Somehow, this half-assed call to action serves to inspire women around the country, resulting in an excruciatingly stupid montage of women painting their faces to look like the Bride, shooting guns in the air, and screaming “Brain attack!” in the streets, while we see a series of newspaper headlines that are just embarrassingly empty Riot Grrrl references. (For a brief moment in this montage we also see — and I swear I am not joking — a shot of a 1936 woman twerking on the hood of a car.) This baffling eruption of proto-feminist violence goes nowhere and is never touched on again. The feminism in this movie feels like the cinematic equivalent of Rose McGowan taking a photo of herself raising her fist in the air and then going home, satisfied with another day’s work of activism. What are we fighting for? Who cares! Brain attack!

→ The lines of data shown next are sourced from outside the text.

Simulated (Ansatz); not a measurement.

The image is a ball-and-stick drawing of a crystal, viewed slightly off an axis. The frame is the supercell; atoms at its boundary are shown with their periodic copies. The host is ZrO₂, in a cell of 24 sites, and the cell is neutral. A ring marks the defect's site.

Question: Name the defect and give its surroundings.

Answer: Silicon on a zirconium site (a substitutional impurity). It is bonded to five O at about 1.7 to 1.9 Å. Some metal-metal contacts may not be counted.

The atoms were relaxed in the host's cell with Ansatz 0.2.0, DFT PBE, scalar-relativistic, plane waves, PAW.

Female rage is obviously a rich and somehow still tragically under-explored territory in mainstream film, but the Bride is all rage, no substance. And sure, female rage at the expense of complicated interiority can be highly effective when a film commits to it (like, to name one off the top of my head, the spectacular Revenge, the first feature film from Coralie Fargeat, director of The Substance), but The Bride! wants to have it both ways, suggesting a rich inner life and larger questions for its protagonist without, you know, actually showing any of that.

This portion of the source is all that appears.